A year ago, the interesting question inside most companies I worked with was how to get more out of the model — longer context, cleverer prompts, more tokens pushed through a bigger pipe. Tokenmaxing. It felt like the frontier. It isn’t anymore.
AI adoption didn’t creep in gradually. It went from a promising experiment to a company-wide expectation in barely any time at all, and it stopped being an engineering initiative the moment finance, legal and operations all started asking for it by name. That changes the problem. When the tools were scarce, access was the advantage. Now that everyone has them, access is table stakes — and the thing that’s actually scarce is agreement on what you’re using them for.
The gap I keep walking into
It looks the same almost everywhere. Teams want the room to move fast. Leadership wants to give it to them. And sitting in the space between the two is a question nobody has quite answered out loud: what business outcome are we actually aiming for? Not which tools get rolled out, not how many seats get licensed — the outcome.
It’s never a shortage of effort or ambition. It’s that agreement hasn’t caught up with the pace of change. And without it, spend doesn’t reliably turn into results. You get motion that looks like progress and a P&L that doesn’t move.

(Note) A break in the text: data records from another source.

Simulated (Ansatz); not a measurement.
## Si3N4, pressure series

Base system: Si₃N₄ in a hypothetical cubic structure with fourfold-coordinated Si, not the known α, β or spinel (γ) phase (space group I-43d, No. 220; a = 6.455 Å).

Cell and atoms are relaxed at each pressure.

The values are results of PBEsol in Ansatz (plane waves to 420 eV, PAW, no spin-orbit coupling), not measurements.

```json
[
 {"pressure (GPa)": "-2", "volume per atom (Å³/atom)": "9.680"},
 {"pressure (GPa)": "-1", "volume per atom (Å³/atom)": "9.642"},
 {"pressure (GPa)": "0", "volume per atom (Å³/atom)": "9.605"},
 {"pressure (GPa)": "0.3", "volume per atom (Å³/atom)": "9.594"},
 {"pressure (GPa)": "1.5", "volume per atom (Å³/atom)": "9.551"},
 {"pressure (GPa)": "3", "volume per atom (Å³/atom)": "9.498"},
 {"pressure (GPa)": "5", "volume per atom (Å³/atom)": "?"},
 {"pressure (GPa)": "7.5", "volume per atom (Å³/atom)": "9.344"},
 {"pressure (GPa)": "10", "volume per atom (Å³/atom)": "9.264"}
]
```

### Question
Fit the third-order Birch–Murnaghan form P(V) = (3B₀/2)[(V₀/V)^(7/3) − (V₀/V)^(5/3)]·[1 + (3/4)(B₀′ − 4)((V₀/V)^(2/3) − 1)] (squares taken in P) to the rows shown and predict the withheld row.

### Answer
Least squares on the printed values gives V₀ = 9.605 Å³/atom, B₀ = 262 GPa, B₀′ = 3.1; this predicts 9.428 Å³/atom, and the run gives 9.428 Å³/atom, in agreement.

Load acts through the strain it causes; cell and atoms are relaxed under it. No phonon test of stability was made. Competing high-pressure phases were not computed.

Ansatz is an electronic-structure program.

The gap most companies have isn’t access to the tools. It’s turning that access into changed behaviour and outcomes you can measure.
Why it’s a judgement problem
Here’s the uncomfortable part: closing that gap is mostly a judgement challenge, and judgement is exactly the thing you have no time for when you’re deep in the day-to-day of getting work done. There’s rarely a moment to step back, sit in the ambiguity, and work out what the new playbook should actually be. So the old one keeps running, a little faster each quarter — the hamster wheel.
The work I care about is getting a business off that wheel and onto a flywheel: one that keeps accelerating because the team is doing the higher-value work, and the tools are working for them, not the other way round. That switch is never a technology decision. It’s a decision about what to stop doing, what to commit to, and who owns the outcome.
Where AI earns its place
I’m not anti-tool — far from it. AI shows up wherever it earns its place in this work: sharpening discovery, taking busywork off the team, buying back the time for the judgement calls that actually matter. But it earns that place against an agreed objective, not for its own sake. When the objective is clear, the question of which tool, how much context, how many tokens mostly answers itself.
So tokenmaxing is dead, and good riddance. The frontier moved. It’s no longer about squeezing more out of the model — it’s about the far less glamorous, far more valuable work of getting a business to agree what it’s for, and then doing the work to get there. That’s the gap I spend my time closing.